Skip to main content

Universal errors-and-erasures Reed Solomon codec (error correcting code) in pure Python with extensive documentation

Project description

https://travis-ci.org/lrq3000/unireedsolomon.svg?branch=master https://coveralls.io/repos/lrq3000/unireedsolomon/badge.svg?branch=master&service=github https://badge.fury.io/py/unireedsolomon.svg https://img.shields.io/pypi/dm/unireedsolomon.svg

Written from scratch by Andrew Brown <brownan@gmail.com> <brownan@cs.duke.edu> (c) 2010. Upgraded by Stephen Larroque <LRQ3000@gmail.com> in 2015.

Licensed under the MIT License.

This library implements a pure-Python documented universal Reed-Solomon error correction codec with a mathematical nomenclatura, compatible with Python 2.6 up to 3.4 and also with PyPy 2 and PyPy 3.

The project aims to keep a well commented and organized code with an extensive documentation and mathematical clarity of the various arithmetic operations.

How does this library differs from other Reed-Solomon libraries?

  • universal: compatibility with (almost) any other Reed-Solomon codec. This means that you can choose the parameters so that you can either encode data and decode it with another RS codec, or on the opposite encode data with another RS codec and decode this data with this library.

  • errors-and-erasures decoding allows to decode both erasures (where you know the position of the corrupted characters) and errors (where you don’t know where are the corrupted characters) at the same time (because you can decode more erasures than errors, so if you can provide even a few know corrupted characters positions, this can help a lot the decoder to repair the message).

  • documented: following literate programming guidelines, you should understand everything you need about RS by reading the code and the comments.

  • mathematical nomenclatura: for example, contrary to most other RS libraries, you will see a clear distinction between the different mathematical constructs, such as the Galois Fields numbers are clearly separated from the generic Polynomial objects, and both are separated from the Reed-Solomon algorithm, which makes use of both of those constructs. For this purpose, object-oriented programming was chosen to design the architecture of the library, although obviously at the expense of a bit of performance. However, this library favors mathematical clarity and documentation over performance (even if performance is optimized whenever possible).

  • pure-Python means that there are no dependencies whatsoever apart from the Python interpreter. This means that this library should be resilient in the future (since it doesn’t depend on external libraries who can become broken with time, see software rot), and you can use it on any system where Python can be installed (including online cloud services).

The authors tried their best to extensively document the algorithms. However, a lot of the math involved is non-trivial and we can’t explain it all in the comments. To learn more about the algorithms, see these resources:

Also, here’s a copy of the presentation one of the authors gave to the class Spring 2010 on his experience implementing this library. The LaTeX source is in the presentation directory.

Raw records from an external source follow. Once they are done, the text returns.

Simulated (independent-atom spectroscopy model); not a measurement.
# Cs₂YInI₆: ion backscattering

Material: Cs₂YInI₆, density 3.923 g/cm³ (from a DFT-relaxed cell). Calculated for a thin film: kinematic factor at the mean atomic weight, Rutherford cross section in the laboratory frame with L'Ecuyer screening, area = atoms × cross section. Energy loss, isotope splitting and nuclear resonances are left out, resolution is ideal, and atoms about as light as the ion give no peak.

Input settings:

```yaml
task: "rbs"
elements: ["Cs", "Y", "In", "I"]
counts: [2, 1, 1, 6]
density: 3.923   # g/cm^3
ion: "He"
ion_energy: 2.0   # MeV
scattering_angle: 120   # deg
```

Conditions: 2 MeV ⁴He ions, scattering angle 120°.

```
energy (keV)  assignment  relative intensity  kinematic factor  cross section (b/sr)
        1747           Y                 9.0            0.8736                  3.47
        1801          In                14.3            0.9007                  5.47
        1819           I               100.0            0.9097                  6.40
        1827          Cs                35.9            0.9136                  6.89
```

http://www.cs.duke.edu/courses/spring10/cps296.3/decoding_rs.pdf

The code was lately updated to support errors-and-erasures decoding (both at the same time), and to be universal (you can supply the parameters to be compatible with almost any other RS codec).

The codec has decent performances if you use PyPy with the fast methods (~1 MB/s), but it would be faster if we drop the object-oriented design (implementing everything in functions), but this would be at the expense of mathematical clarity. If you are interested, see the reedsolo library by Tomer Filiba, which is exactly the same implementation but only functional without objects (results in about 5x speedup).

Files

rs.py

Holds the Reed-Solomon Encoder/Decoder object

polynomial.py

Contains the Polynomial object (pure-python)

ff.py

Contains the GF2int object representing an element of the GF(2^p) field, with p being 8 by default (pure-python)

polynomial.pyx

Cython implementation of polynomial.py with equivalent functions (optional)

ff.pyx

Cython implementation of ff.py with equivalent functions (optional)

Documentation

unireedsolomon.rs.RSCoder(n, k, generator=3, prim=0x11b, fcr=1, c_exp=8)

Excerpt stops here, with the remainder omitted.